Kicking off the Budget consultations with agriculture experts and India Inc, as she prepares for her maiden Budget to be presented on July 5, Finance and Corporate Affairs Minister Nirmala Sitharaman, said that concerns of the farm sector are high on priority list of the government.

Experts from the farm sector suggested measures to improve the food processing sector and introduction of technology-intensive processes in the non-farm sector and treating solar energy as third crop to augment income of farmers.

Incentivising and popularising usage of organic manure for improving carbon content in soil, resolving GST issues related to Farmers Producers Organisations (FPO), incentive for agro processing units in the border districts and enhancing investments in R&D in the agriculture sector were also part of the suggestions.

Other suggestions included filling up of vacancies in agricultural universities, increasing investment in micro irrigation and solar pumps, financial incentives to the States for implementing agricultural market reforms, promotion of handlooms and handicrafts in the North-Eastern States for employment generation and enhancing rural income, creating of aggregators for farm equipment and promotion of non-IT related rural start-ups. Few suggestions for the dairy sector were also submitted related to tax and duty structure and improving Prime Minister Krishi Sinchai Yojna (PMKSY).

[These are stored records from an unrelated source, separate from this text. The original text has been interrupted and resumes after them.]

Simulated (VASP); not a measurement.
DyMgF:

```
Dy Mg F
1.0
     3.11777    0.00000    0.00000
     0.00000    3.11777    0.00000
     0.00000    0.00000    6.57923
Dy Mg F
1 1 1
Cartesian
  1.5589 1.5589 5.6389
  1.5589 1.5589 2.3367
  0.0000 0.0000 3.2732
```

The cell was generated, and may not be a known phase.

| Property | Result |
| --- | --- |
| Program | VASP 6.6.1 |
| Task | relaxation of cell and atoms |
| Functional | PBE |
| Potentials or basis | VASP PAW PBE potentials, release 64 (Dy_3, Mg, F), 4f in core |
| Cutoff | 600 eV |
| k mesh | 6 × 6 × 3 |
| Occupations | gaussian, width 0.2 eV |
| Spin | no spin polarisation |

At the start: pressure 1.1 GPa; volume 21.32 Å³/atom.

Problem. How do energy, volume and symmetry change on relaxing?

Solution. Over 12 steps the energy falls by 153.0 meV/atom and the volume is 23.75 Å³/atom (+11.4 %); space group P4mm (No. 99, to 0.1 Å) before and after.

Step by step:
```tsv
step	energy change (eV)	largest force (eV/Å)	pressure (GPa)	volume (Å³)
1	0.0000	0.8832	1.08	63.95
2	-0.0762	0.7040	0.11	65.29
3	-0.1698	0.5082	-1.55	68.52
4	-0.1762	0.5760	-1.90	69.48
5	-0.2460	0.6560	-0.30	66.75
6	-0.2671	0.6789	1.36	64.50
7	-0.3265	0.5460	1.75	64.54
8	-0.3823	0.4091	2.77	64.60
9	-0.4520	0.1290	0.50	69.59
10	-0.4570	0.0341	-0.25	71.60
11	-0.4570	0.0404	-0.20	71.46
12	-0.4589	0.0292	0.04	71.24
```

India Inc put forward suggestions concerning industrial sector, land reforms, special economic zones, industrial policy, investment in research and development, simplification of tax regimes, tapping potential in tourism sector. It also made suggestions on Foreign Direct Investment (FDI), Good & Services Tax (GST), Capital Gains Tax, Corporate Tax, MSME sector, e-commerce, skill development, education and healthcare sectors, start-ups, media and entertainment sector and food manufacturing industry.

In its submission, the CII called for a simplified taxation regime besides other ideas for promoting growth and investment. “For this to fructify, a timeline for a taxation regime (Direct Tax) needs to be announced where the highest rate should be 18 per cent in addition to removing all exemptions and not doing grandfathering,” Vikram S Kirloskar, President, CII, said. A three-year roadmap for reducing the Income-Tax Act document to 4-5 pages was also sought.

Further, in order to bring down the high tax rates on capital which is a major deterrent for flow of capital, the CII President suggested bringing down the Dividend Distribution Tax to 10 per cent, from 20 per cent. It should also not be taxed at the hands of the investor.